2015年8月11日 星期二

完美的烘焙

http://legacy.sweetmarias.com/library/node/4710



There's a phrase I've been guilty of using in the past, but now really bugs me. The gist of it is:
"I'm just trying to roast the coffee to show its best qualities, without showing my influence over it."


Yes, there are amazing characteristics latent in some coffees, and you can surely ruin those with too heavy a hand (er.. too heavy a roast). But here is my problem. The coffee trade is a value-added agriculture endeavor. At each step of the way, there is value added to the product and the price of the product increases accordingly. If you aren't adding any value through your roasting and it is only these inherent qualities which make a coffee special, then how on earth are you going to charge the prices that you're asking?

咖啡有其潛在的特質,但你的烘焙不是只有表現他原來的樣子而已,咖啡豆經過烘焙後,必須增加其價值。否則要烘焙師何用。

In the past few years, the "perfect roast"  has meant a very light roast, just a few seconds past the end of first crack (or, regrettably, even earlier).   You would think "roasting" had become a bad word. You hear people say "I don't want to taste 'roast' in the coffee." What? Unless you want a mouth full of astringency and possibly a stomach ache, you DO actually need to roast coffee before drinking it. And that requires you make decisions. Under-roasting is being applied to all kinds of green coffees with the same lack of fore-thought that dark roasting used to be slathered on everything.  The issue might stem from some confusion between the brightness that comes from good acidity, and what seems like brightness from light roasting.

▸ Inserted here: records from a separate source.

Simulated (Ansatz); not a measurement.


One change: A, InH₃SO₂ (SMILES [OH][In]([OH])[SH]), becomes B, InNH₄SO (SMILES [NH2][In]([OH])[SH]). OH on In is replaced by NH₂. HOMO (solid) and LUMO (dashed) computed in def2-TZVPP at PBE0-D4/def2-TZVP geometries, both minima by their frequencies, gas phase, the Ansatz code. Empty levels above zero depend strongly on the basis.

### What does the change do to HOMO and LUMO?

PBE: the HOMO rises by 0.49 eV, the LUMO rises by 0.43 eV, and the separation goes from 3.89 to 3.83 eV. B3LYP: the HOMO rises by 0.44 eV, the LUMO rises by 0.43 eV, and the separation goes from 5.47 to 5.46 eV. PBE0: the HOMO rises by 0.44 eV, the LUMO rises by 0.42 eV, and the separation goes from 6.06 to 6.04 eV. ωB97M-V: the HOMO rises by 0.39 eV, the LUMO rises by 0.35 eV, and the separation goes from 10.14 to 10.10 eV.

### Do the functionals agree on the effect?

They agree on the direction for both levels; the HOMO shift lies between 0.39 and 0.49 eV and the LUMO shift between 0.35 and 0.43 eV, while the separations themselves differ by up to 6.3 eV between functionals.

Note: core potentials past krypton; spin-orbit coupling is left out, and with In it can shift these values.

所謂完美烘焙,過去幾年往往指得是非常淺的烘焙。甚至"烘焙"變成一個負面的字眼,好像不該有烘焙的味道,豆子原來的就是最好的。但事實上,除非你想喝超酸澀的咖啡,否則所有咖啡都要經過烘焙。而烘焙咖啡需要烘焙師的決策。不到位的烘焙被應用到各種豆子上,就像過去什麼豆子都烘的太深的深烘年代一樣。這些迷思,來自於咖啡的明亮感來自好的酸味,而酸就來自輕烘焙。


Justin Carabello of Carabello Coffee says:
"[Roasting]'s  my part of the whole process from seed to cup. I'm the roaster, the one who helps transform [the coffee] from green to brown."


There is no perfect roast for any particular coffee, and the idea that there is such a thing is the root of the dilemma.  Getting fixated on the nailing the "perfect roast" can mean that you end up missing something else really surprising and amazing about a coffee.  Commercial roasters sometimes get locked into one roast as their signature - and then stop experimenting.  From a home roasting perspective, there is more room for experimentation, since the audience for your roasts is mainly yourself.

沒有完美的烘焙存在在任何特定的咖啡中。這根源於烘焙的兩難困境,維持固定的完美烘法,表示你可能失去其他嘗試的機會去發現這支咖啡其他有趣且令人驚奇的點。商業大宗烘焙師彈性較少,因為他要維持某種傳統或特徵,相對於家庭自烘,顧客只有自己,家庭自烘有比較多的變化可能。


What gets lost is the importance of roast development, or controlling different aspects of the roast to pull out different characteristics of the coffee.  Sweetness, body, and acidity are all greatly affected by decisions you make at certain times during the roast. You can shape the roast so that  brightness is more front-loaded or more in the finish, or so that the sweetness is more fruited or more bittersweet-cocoa. Depending on the coffee and how you're brewing it, or selling it for someone else to brew, this is such an important skill to learn.
Great coffee isn't just the exotic. The great coffee experience can be something that's sweet, clean, and balanced. That's a great coffee experience, for anyone, at anytime. Great coffee is any number of things, including approachable and accessible.